Sounds of Belonging provides keen insight into the constant buzz of immigration on the airwaves. Some questions that propel this book: What sonically constitutes the Latina/o experience in the United States? Also, what immigration-related sounds are found on Spanish-language radio airways? Casillas’s emphases shows how little we know of how the Latina/o sounds.
Sounds of Belonging deftly navigates the historical and contemporary domains of Spanish-language radio, theorizing them as a dynamic sonic terrain where we can listen to struggles for and against power, as well as to modalities of difference. Beginning with the traces of Spanish-language radio that emerged early in American radio’s so-called “Golden Age” in the 1930s-1940s, moving through the activist-driven bilingual Chicano community radio of the 1960s and 1970s, and then laying out the landscape of the highly profitable world of Spanish-language broadcasting today, Casillas guides readers through a historical trajectory of Spanish-language radio. She draws from Spanish-language radio broadcasting in its commercial and non-commercial iterations, while keeping tuned to the transnational connections transmitted through these frequencies.
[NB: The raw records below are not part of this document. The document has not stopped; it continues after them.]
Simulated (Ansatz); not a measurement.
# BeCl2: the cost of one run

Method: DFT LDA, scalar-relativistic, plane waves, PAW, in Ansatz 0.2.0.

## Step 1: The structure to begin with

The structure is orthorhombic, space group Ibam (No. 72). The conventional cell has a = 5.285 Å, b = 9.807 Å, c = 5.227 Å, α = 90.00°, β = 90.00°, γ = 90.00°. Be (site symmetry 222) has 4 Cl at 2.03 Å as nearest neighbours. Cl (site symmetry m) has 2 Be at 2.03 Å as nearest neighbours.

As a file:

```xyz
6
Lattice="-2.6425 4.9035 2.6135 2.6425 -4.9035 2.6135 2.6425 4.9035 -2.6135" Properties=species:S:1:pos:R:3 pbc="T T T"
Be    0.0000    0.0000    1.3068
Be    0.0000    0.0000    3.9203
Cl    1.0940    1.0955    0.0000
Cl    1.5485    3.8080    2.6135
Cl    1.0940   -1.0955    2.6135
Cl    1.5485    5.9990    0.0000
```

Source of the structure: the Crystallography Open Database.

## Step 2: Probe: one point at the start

Casillas engages with critical cultural studies, Chicana/Latina studies, and radio/media studies to explore the production of masculinity on El Cucuy’s morning radio program. Casillas studies El Cucuy as both an on-air personality and a political figure advocating for immigrants’ rights, illustrating the “complex interplay of gender, labor, and globalization” (104). While El Cucuy’s “shock-jock” style–imbued with sexual humor–often garners him comparison to Howard Stern or Rush Limbaugh, El Cucuy does more than shock and entertain his listeners. Casillas argues that sound and immigrant listening practices are integral to El Cucuy’s discursive aural constructions of a transnational working-class male audience, one that is not shamed for speaking Spanish, enjoying ranchera music, or laboring in “women’s work.” However, by highlighting how El Cucuy and his listeners reinscribe traditional gender roles that silence and marginalize Latinas, Casillas reveals the complexity of El Cucuy’s political advocacy for male workers on the one hand, and the program’s misogynistic message on the other.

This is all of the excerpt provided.